Thursday
May 4, 2000
Is It a Month?
Poem: "Is it a Month?" by John Millington Synge (1871-1909).
It's the birthday of novelist DAVID GUTTERSON, born in Seattle (1956). His novel Snow Falling on Cedars (1995) is set in the aftermath of World War Two, in a Northwest fishing town on Puget Sound. When a local fisherman is found mysteriously drowned, a Japanese American is charged with his murder.
It's the birthday of novelist GRAHAM SWIFT, born in London (1949) whose 1996 novel Last Orders won Britain's Booker Prize but also touched off controversy when reviews began comparing its plot with William Faulkner's As I Lay Dying. Swift furiously replied that authors are inevitably influenced by one another's work, but the idea that he had stolen from Faulkner was out of the question.
On this day in 1948, Norman Mailer's first novel, THE NAKED AND THE DEAD, WAS PUBLISHED. Mailer, just 25, became an overnight literary sensation. He had served as an infantryman in the Philippines during World War Two, then served in U.S. occupation forces in Japan. Then, on the G.I. Bill, he enrolled at the Sorbonne in Paris, where he wrote the book.
In 1939 on this date, JAMES JOYCE'S NOVEL FINNEGAN'S WAKE WENT ON SALE in London and New York. At a party to celebrate the publication, Joyce's wife Nora said, "Well, Jim, I haven't read any of your books, but I'll have to someday, because they must be good considering how well they sell." The reviews were mixed; the book in fact did not sell well, at least not in Joyce's lifetime. He died 20 months later.

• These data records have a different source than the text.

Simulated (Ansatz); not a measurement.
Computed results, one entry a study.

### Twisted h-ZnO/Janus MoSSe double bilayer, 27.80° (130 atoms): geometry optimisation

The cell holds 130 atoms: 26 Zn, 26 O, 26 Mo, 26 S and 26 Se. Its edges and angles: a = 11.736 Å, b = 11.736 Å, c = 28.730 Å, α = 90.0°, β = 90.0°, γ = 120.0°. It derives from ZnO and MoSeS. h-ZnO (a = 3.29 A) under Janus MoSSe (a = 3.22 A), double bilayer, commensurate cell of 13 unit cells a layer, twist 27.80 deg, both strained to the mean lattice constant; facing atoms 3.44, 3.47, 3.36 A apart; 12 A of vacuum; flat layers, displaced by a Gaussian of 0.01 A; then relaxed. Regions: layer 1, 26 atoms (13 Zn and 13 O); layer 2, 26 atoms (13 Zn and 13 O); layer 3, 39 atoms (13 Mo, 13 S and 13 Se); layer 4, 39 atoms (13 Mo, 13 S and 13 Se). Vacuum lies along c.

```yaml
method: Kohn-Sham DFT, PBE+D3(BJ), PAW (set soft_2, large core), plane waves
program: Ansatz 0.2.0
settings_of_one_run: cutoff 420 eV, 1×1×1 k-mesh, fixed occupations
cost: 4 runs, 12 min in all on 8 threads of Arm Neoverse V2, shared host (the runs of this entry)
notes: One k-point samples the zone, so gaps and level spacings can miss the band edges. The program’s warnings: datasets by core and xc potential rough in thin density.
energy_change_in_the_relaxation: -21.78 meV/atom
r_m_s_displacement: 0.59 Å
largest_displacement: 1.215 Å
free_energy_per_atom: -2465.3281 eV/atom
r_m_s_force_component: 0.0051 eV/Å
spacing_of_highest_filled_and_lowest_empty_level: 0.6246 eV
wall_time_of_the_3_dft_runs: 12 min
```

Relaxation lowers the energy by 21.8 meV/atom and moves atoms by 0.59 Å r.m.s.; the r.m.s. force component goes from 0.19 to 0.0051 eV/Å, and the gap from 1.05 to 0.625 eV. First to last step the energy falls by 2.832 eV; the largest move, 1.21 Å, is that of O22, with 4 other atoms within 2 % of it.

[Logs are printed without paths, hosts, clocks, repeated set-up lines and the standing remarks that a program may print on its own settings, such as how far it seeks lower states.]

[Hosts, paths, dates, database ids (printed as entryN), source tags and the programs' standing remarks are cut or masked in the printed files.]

It's the birthday of Israeli writer AMOS OZ, born in Jerusalem (1939). He wrote his novels in Hebrew, which he called as exuberant a language as Elizabethan English. His titles include My Michael (1972), The Hill of Evil Counsel (1978), and Fima (1991).
It's the birthday of actress AUD REY HEPBURN, born near Brussels (1929) to a Dutch mother and English father. On the Riviera she was spotted by the novelist Colette, who insisted the teenager star in the Broadway version of her novel Gigi, which led to the film Roman Holiday, made when Audrey Hepburn was 19.
It's the birthday of poet THOMAS KINSELLA, born in Dublin (1928), to a family where the men generally worked in the Guinness Brewery. His collection Another September (1958) won a Guinness Poetry Award.
On this day in 1863, Confederate GENERAL STONEWALL JACKSON WAS MORTALLY WOUNDED, mistakenly cut down in a withering volley by his own troops, at twilight, as he rode back from the front lines after directing the defeat of Union forces at the Battle of Chancellorsville.